Growth funds invest in stocks that the fund's portfolio manager believes have potential for significant price appreciation and for large capital gains. Many of these portfolios focus on companies in expanding industries.
Equity income funds invest in stocks that regularly pay dividends.
Small-cap, mid-cap, or large-cap stock funds select from companies within a certain size range. Economic cycles tend to favor different sized companies at different times, so, for example, a small-cap fund may be doing very well at a time when large-cap funds are more stagnant, and vice versa.
Taxable Bond funds are bonds issued by corporations or the U.S. government/agencies.

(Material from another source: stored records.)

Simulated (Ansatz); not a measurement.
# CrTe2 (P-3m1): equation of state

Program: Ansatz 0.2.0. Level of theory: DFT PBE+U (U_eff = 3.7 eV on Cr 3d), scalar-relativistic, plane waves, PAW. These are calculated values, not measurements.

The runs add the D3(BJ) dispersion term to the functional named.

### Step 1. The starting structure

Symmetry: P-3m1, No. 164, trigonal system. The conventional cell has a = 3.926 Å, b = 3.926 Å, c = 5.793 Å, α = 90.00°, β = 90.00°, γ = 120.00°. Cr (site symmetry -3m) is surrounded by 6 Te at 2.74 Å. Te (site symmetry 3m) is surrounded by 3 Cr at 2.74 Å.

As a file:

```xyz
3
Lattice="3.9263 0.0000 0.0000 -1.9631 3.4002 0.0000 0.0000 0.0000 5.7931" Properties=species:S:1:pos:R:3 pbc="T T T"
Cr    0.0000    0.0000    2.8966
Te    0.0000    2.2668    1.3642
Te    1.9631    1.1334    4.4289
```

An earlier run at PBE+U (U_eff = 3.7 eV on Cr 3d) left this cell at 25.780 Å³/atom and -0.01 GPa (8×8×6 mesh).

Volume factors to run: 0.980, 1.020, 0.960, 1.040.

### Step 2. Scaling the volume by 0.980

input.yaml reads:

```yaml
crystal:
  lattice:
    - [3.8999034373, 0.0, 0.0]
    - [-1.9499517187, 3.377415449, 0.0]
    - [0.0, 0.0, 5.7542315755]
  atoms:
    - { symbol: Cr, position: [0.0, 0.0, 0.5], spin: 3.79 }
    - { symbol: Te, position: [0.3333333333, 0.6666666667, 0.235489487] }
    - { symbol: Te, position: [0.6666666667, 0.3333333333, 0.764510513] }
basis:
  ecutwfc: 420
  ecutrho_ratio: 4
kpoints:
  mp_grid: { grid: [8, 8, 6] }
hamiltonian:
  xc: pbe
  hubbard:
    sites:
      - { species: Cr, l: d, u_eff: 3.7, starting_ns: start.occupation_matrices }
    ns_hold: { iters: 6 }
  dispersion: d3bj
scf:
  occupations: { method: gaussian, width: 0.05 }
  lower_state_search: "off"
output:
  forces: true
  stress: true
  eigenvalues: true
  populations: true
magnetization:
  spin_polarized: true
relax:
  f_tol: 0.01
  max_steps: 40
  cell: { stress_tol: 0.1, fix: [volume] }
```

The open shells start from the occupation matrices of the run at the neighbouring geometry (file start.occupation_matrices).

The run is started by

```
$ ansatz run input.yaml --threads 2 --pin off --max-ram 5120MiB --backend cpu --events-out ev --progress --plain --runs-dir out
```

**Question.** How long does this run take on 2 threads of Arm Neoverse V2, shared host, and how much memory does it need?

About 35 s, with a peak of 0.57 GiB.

Municipal Bond funds are issued by various state and local governments. The income from these bonds is generally free from federal taxes and in certain cases from state and local taxes.
Balanced funds invest in a mixture of stocks and bonds to build a portfolio diversified across both asset classes. The target percentages for each type of investment are stated in the prospectus. Because stocks and bonds tend to do well during different phases of an economic cycle, balanced funds may be less volatile than pure stock or bond funds.
Target-date funds, sometimes called lifecycle funds, are funds of funds that change their investments over time to meet goals you plan to reach at a specific time, such as retirement. These portfolios provide diversified exposure to stocks, bonds and cash. Typically, target-date funds are sold by date, such as a 2025 fund. The farther away the date is, the greater the risks the fund usually takes at first. As the target date approaches, portfolio management adjusts the allocation. Note: The principal value of the target-date funds is not guaranteed at any time, including at the target date.
Money market funds invest in short-term debt, such as Treasury bills and the very short-term corporate debt known as commercial paper. These investments are considered cash equivalents. Money market funds invest with the goal of maintaining a share price of $1 while earning interest for shareholders with a goal of preserving capital. They are sometimes considered an alternative to a bank savings account although they aren't insured by the FDIC. Some funds have private insurance.